Are we heading in the same direction?


With an increasing frequency of terrorist attacks, rape, murder and suicides, along with curtailed freedom of dress and expression, topping the long list of woes that plague the human life, is the fabric of our presence and its essence of love, moving towards an over-dye of fear?
 

Sunday, 3 July 2016

Bird-Signs in the sky


This evening in the pool, looking up into the skies, grey and cloudy. I chanced upon the flight of birds, up, up, up and up, flying really high. Black silhouettes against a darkening sky, I couldn't tell which specie of birds they were. They could have been pigeons and more than likely they were. The height at which they flew, however did make made me question the possibility that it was a flock of pigeons. I'm no ornithologist, nor avid bird watcher so, I really couldn't tell and besides, what the species was, wasn't relevant. 

What caught my attention and momentarily stemmed the flow of my breath, making me gasp with delight, was the perfect formation they flew in. It was like the ones we have heard of and seen in videos and photographs of migrating birds. I'd never seen anything like it before - not been a witness to an actual flight. 

The pigeon abounds in the crevices and eaves of my apartment building in Gurgaon and I've often seen them flying around. It's a lovely sight to see birds soaring high into the limitless sky. And very inspiring too! But, I'd never seen them fly in such a perfect formation and one which was sustained, by the flock of birds that drew it in the sky, for a considerable distance and length of time. Like a choreographed and well rehearsed performance, their movements were perfectly aligned and timed to perfection. 

One bird, in the centre, was pointing the way as others panned out on either side, a little lag behind each bird, followed another and another and many more - at least ten on each side. They flew in a near perfect 'V' formation that never quivered in their flight, nor was it disturbed by cloud or breeze. It was a flawless 'V'

I lay on my back, in the cooling aquamarine water of the pool below, watching them intently, without moving a limb. I was mesmerized by this unusual sight, so minuscule to my vision, on the earth, miles below their soaring height. They flew from South-West to North-East and as I delighted in the spectacle, I said to myself: yeah! It's a 'V' for vict.....stopping short of finishing the sentence. Remembering the recent spate of terror acts, adding to the atrocities that are enacted each day, somewhere or other, on some animal, place, person or thing, how could any creature living on this planet signal to alien beings, angels  or spirits that reside in universes parallel to and beyond ours, any sign of victory? 

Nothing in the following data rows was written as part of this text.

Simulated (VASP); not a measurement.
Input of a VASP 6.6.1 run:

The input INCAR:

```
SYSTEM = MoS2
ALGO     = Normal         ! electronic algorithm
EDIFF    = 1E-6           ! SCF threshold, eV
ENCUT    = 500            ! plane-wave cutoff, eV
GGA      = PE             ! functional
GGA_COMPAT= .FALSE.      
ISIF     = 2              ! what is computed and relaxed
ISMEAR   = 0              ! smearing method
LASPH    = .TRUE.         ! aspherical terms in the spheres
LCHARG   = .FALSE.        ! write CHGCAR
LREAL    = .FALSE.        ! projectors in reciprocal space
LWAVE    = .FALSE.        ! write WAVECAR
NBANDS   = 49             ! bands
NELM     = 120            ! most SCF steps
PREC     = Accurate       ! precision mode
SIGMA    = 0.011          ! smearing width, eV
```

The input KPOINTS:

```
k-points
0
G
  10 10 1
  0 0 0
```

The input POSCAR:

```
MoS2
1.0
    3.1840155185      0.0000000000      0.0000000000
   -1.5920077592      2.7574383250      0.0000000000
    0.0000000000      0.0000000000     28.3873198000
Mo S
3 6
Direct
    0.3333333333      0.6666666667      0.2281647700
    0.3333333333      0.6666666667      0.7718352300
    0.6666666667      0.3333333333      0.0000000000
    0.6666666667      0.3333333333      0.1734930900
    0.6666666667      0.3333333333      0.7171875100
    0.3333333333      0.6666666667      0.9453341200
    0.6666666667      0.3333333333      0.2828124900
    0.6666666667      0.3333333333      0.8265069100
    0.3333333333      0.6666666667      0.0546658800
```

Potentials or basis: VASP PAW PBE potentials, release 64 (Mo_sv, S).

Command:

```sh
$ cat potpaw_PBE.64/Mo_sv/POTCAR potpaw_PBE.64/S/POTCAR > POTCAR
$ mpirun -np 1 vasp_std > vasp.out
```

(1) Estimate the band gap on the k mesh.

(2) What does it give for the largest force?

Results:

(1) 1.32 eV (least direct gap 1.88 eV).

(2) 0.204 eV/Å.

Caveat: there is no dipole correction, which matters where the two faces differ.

What has anyone inhabiting this earth got to be victorious about? So, they must have been sending out a warning to everyone out there, above, below and around them. To anyone who was tuned into their frequency, it could well have been a signal to say that it was time to take flight; for this world, or the region of the universe they were leaving, was a dangerous place to live in. Not one where nature in all its munificence was resplendent in victory, but one where her beings were filled with the venomous 'V' of violence.

But, the more I thought about it, reflecting upon what I'd seen and how I'd gasped in delight. I couldn't equate this response as one that had read a signal of distress. Maybe, what the birds were telling us, was that if we rose high, transcending the baser tendencies of our being - that therein lay our victory.